Casey has violent dreams about their girlhood being destroyed. Kim dismisses these feelings as temporary, while Rae is more understanding. The story takes a fantastical turn when the characters gain the ability to transform into different things as they leave girlhood behind.

Kim becomes a truck in early June—a jacked-up vehicle with big tires who gleefully destroys things and lives boisterously. She embraces this identity fully, crushing cars and causing chaos. In late July, Casey becomes a gun, specifically a standard handgun. They’re disappointed by this form, wishing for something more dramatic. Casey accidentally shoots someone and feels conflicted about causing harm, highlighting their discomfort with violence despite their earlier violent fantasies.

In the fall, Rae takes a different path, becoming a boy. Unlike Kim’s dramatic transformation into a truck or Casey’s into a gun, Rae looks almost the same—still wearing cute socks and keeping his friendship bracelet tattoo. This confuses Casey, who doesn’t understand why Rae would keep “girl stuff.” Rae explains that it was never girl stuff—it was always just his stuff, and he was always a boy.

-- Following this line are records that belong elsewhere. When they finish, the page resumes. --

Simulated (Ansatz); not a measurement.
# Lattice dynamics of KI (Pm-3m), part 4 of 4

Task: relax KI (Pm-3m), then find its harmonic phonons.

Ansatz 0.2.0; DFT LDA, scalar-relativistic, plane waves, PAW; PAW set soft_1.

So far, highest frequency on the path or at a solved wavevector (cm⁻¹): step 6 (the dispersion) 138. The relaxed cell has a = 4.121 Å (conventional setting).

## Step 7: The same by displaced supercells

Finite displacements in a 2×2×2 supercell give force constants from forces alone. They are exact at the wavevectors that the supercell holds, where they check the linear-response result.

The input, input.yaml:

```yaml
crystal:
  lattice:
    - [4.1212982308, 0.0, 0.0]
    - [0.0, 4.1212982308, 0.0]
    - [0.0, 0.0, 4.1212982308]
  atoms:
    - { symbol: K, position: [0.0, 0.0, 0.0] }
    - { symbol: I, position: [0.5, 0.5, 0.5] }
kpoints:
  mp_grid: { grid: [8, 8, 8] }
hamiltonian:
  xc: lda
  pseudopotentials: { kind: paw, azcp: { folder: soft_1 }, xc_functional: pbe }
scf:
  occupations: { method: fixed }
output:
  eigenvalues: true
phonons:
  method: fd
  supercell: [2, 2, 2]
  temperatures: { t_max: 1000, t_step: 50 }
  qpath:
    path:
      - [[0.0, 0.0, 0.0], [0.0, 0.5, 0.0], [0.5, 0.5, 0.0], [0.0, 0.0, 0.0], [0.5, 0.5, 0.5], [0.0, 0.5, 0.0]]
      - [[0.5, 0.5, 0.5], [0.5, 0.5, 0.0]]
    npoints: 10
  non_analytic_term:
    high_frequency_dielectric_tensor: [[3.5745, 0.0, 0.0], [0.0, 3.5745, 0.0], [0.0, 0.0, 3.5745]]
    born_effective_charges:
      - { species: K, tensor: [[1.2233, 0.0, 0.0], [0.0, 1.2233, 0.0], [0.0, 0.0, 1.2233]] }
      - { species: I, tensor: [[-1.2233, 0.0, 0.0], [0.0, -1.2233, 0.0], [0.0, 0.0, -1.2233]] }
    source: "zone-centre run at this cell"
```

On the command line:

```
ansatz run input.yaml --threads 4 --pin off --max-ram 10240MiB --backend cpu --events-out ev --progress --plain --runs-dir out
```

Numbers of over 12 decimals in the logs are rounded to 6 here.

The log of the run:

Casey continues transforming into various objects: a racing bicycle, a rotary telephone (their favorite because they could listen to conversations), an alligator, mundane items like a dinner roll and a dime. They try being a video game console, then have traumatic experiences as a syringe involved in an overdose. They even try being a rock, sitting passively through weather cycles, and attempt returning to being a girl named Casey—but find they can no longer inhabit that identity.

Watching Kim thrive as a truck and Rae content as a boy who does “boy stuff” like painting his nails and birdwatching, Casey has a realization: they won’t discover what they want to be until they stop being what they don’t want to be. Remembering their earlier question to Rae about wanting to “fire himself into the sun,” Casey realizes that while Rae didn’t want that, they do.

The story ends with Casey having launched themselves into space, traveling toward the sun at 28,000 kilometers per hour. They have six months left in their seven-month journey. Rather than being destructive or nihilistic, this act represents hope—Casey feels warmth on their face and describes it as feeling “like hope.”

The story uses fantastical transformation as a metaphor for gender transition and identity exploration, showing three different paths: Kim’s exuberant embrace of a new form, Rae’s quiet affirmation of who he always was, and Casey’s ongoing journey of self-discovery that requires leaving everything behind to find themselves.